Don Wright/Associated Press

Hiring Hue Jackson a Catastrophe Waiting to Happen for NFL Teams

Gary Davenport

As far as NFL head coaches go, Hue Jackson was a history-maker. Over two-plus seasons at the helm of the Cleveland Browns, he won three times in 40 games. His .205 winning percentage as a head coach with the Oakland Raiders and Browns is the second-lowest of all time.

However, despite that run of futility and a messy divorce from the Browns that led Baker Mayfield, Cleveland's star quarterback, to call Jackson "fake," the Cincinnati Bengals are interviewing Jackson for their head coaching vacancy. Reports also linked him to the Minnesota Vikings as a potential permanent successor to fired offensive coordinator John DeFilippo.

If there were any question that NFL teams needed to think outside the box more, the fact that two franchises would consider giving a job to the worst head coach in modern NFL history settles it.

Hiring Jackson would be a catastrophe, and that franchise will have no one to blame but itself—because this is a disaster anyone can see coming from a million miles away.

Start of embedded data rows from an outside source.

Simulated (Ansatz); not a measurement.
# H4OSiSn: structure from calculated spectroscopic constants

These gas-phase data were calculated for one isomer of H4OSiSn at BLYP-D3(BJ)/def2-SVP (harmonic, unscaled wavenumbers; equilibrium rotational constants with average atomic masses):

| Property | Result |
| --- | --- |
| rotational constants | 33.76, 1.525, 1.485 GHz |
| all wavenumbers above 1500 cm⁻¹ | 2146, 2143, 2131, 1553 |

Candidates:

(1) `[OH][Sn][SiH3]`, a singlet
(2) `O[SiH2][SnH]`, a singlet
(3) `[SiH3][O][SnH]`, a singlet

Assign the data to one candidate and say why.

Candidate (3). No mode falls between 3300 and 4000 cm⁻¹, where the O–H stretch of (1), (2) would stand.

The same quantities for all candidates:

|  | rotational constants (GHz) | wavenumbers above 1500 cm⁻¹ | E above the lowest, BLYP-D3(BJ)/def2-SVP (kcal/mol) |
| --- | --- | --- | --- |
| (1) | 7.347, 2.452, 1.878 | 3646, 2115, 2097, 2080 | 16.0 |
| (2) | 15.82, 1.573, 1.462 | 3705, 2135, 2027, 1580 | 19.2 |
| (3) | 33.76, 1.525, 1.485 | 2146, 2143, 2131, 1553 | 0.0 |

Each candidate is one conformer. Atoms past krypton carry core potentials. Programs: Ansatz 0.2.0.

David Richard/Associated Press

In his farewell press conference, ousted Bengals head coach Marvin Lewis was the first to mention Jackson as his potential replacement.

"I think he's more than qualified," Lewis told reporters, per Ryan Wilson of CBSSports.com. "I think he's been in a couple of difficult situations, and that's tough, and it hasn't broke his way. But I think he's an excellent football coach. He's a great motivator. He's detailed. So I think he deserves an opportunity. If not here, somewhere else."

To be fair, some pundits and sportswriters suggested Jackson as well—including me.

The difference? I was kidding.

Yes, Jackson went 7-4 over his first 11 games as coach of the Raiders in 2011. But during that stretch quarterback Jason Campbell got hurt, team owner Al Davis died and Jackson stepped into the power vacuum created by Davis' death and engineered a disastrous trade for veteran quarterback Carson Palmer—calling it at the time, "the greatest trade in football."

The Raiders went 1-4 over their last five games, finished 8-8, and one of Reggie McKenzie's first acts as Oakland's new general manager was to show Jackson the door.

Ed Zurga/Associated Press

Jackson's second stint as a head coach was worse. So, so much worse.

There's no other way to put it: His 2.5 seasons in Cleveland represent the worst tenure by any head coach in the Super Bowl era. Maybe any era. A 1-15 record in 2016. The second 0-16 season in NFL history in 2017. And a 2-5-1 mark over 2018's first half before GM John Dorsey fired Jackson.

Afterward? Cleveland went 5-3—three more wins than Jackson had in a sample size that was five times as big.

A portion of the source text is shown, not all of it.